Apex: relation between apex.parallel.DistributedDataParallel and torch.distributed

Created on 3 Nov 2018 · 3Comments · Source: NVIDIA/apex

I haven't gone through the code yet.
Could anyone give a quickly explain about the relation between apex.parallel.DistributedDataParallel and torch.nn.parallel.DistributedDataParallel, as well as torch.distributed.launch?

Source

xmyqsh

Most helpful comment

Right now, I'd recommend torch.nn.parallel.DistributedDataParallel for all practical purposes. It's pretty darn good (fast and robust).

mcarilli on 17 Jun 2019

👍2

All 3 comments

apex.parallel.DistributedDataParallel and torch.nn.parallel.DistributedDataParallel have the same purpose. They are model wrappers that automatically take care of gradient allreduces during the backward pass. Their usage is almost identical. The Apex version offers some features that the torch version does not, but we plan to merge Apex features into upstream eventually, so for forward compatibility, you may as well just use the torch version.
apex.parallel.DistributedDataParallel example
torch.nn.parallel.DistributedDataParallel example (note the slightly different constructor arguments)
FP16_Optimizer happens to be used in these examples, but its presence is unrelated to the DistributedDataParallel wrappers. You can ignore it.

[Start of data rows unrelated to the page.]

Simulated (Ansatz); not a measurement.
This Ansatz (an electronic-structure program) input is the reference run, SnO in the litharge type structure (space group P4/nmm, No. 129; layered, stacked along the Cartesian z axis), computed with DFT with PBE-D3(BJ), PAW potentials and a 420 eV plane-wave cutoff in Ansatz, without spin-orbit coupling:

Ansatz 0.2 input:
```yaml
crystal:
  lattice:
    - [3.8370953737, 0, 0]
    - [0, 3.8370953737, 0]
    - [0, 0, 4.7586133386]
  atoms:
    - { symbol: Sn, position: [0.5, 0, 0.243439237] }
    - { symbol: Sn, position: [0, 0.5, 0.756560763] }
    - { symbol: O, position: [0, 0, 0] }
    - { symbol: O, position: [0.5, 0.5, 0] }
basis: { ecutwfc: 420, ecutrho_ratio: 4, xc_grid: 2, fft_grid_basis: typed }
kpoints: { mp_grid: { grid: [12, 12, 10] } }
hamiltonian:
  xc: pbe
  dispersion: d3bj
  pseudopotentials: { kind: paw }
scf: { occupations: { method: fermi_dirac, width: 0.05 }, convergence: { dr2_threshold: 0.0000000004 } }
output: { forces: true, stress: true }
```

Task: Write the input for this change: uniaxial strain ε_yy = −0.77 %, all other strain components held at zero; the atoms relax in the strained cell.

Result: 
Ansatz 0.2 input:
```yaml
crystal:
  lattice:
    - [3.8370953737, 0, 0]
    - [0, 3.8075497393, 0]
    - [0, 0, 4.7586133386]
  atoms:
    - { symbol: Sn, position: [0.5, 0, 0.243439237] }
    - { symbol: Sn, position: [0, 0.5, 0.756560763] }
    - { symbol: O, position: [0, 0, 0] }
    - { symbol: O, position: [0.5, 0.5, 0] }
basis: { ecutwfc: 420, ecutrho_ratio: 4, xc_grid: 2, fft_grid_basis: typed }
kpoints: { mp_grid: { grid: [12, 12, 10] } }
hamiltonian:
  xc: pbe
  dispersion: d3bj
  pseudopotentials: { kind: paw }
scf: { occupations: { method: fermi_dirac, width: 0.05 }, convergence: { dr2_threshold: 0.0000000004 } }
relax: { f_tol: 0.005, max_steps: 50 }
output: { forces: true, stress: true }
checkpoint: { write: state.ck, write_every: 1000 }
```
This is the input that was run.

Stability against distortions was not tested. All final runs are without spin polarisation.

torch.distributed.launch is a wrapper script intended to spawn multiple processes, and supply them with the arguments and the environment necessary to set up distributed training within each process. torch.distributed.launch can be used with either apex.parallel.DistributedDataParallel or torch.nn.parallel.DistributedDataParallel.

mcarilli on 5 Nov 2018

👍1

I understand that they both have the same purposes, but are there any potential/theoretical advantages to using the apex vs torch, aside from extra options? Performance/speed?